Post
by felini » Thu May 28, 2009 10:22 pm
I have a 601, all wood and metal, nothing plastic on the 601. It has awesome organ sounds, some cool rythms and useful fingered chord and memory functions for the auto accompaniment. Every sound sounds the same, with different envelopes and slightly different filtering, but yet the same sound (not a bad thing).
It has two orange buttons, one has an image of an explosion, and the other something like an atom. When you press them, you get two sounds: one makes peeow and the other pooew, or something like that. That´s the best feature on the 601.
When you have the rythm on, you have the option to add a fill in. That´s acomplished by touching a rectangular piece of metal on the front of the keyboard. Not a key, or slider or button, just a piece of metal that acts by the simple touch of a finger, or any other part of your body. That´s weird.
It has vibrato (two speeds), sustain (short or long), vibrato delay, volume pedal and sustain pedal inputs, high and low outputs, and headphones out.
It has its own metal stand, with the word CASIO in big letters. That´s cool for stage, if you´re a Casio freak, like some of us.
With a bit of imagination and good will, you can get a good pinkfloydesque sound, or even portisheadish by using disco rythm at low speed, fingered chord auto accompaniment with memory, organ sound, slow vibrato and playing minor chords. Remember: imagination!
Conclussion: it sounds great, it has weird features and it will never break or need a service. Perfect.

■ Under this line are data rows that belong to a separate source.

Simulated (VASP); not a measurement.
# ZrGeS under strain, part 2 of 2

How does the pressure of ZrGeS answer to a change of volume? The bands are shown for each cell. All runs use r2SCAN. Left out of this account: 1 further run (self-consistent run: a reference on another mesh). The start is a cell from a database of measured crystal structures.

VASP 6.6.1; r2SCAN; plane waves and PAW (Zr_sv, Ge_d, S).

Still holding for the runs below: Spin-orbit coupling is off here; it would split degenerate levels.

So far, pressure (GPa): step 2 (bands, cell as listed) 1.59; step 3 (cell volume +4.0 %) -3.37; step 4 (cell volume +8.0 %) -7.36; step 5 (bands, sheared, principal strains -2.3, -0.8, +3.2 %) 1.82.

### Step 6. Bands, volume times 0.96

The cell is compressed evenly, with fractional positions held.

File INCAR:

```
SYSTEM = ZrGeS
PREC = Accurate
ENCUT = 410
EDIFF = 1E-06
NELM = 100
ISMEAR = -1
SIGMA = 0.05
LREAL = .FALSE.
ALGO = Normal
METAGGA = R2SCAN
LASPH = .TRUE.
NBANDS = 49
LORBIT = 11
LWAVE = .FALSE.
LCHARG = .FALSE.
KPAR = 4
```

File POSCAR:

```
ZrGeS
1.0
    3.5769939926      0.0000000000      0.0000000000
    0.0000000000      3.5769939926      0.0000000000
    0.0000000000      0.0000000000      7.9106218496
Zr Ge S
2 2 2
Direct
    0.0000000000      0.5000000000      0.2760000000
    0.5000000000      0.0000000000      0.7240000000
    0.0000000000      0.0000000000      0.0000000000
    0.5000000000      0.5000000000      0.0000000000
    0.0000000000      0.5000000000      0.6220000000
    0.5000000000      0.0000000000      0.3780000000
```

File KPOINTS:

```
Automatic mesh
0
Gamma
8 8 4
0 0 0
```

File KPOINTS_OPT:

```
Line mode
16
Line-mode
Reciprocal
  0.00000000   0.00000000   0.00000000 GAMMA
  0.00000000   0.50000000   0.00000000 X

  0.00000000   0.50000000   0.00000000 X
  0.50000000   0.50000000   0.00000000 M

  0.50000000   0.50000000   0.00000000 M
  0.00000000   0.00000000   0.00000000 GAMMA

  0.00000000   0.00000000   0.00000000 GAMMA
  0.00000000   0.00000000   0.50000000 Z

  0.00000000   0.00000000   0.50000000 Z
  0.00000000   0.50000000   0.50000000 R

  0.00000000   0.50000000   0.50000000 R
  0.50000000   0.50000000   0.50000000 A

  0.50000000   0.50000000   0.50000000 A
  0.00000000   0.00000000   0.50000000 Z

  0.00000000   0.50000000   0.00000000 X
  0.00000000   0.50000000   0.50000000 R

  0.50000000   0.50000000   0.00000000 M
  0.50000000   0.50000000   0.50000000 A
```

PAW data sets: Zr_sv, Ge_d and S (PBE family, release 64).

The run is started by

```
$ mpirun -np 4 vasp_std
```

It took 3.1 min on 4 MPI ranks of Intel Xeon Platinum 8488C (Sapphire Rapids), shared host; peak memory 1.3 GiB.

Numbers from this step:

The thing I like most about Casio, is that it always holds a surprise for you, even with the smallest keyboard. Example: I bought a Casio SK-1, and I thought: "wow, a Casio with a sampler, that´s awesome", and when I got it, I found that it had additive synthesis functions and envelopes you could assign to any sound. There´s always something else, like the VL-1, that has a calculator.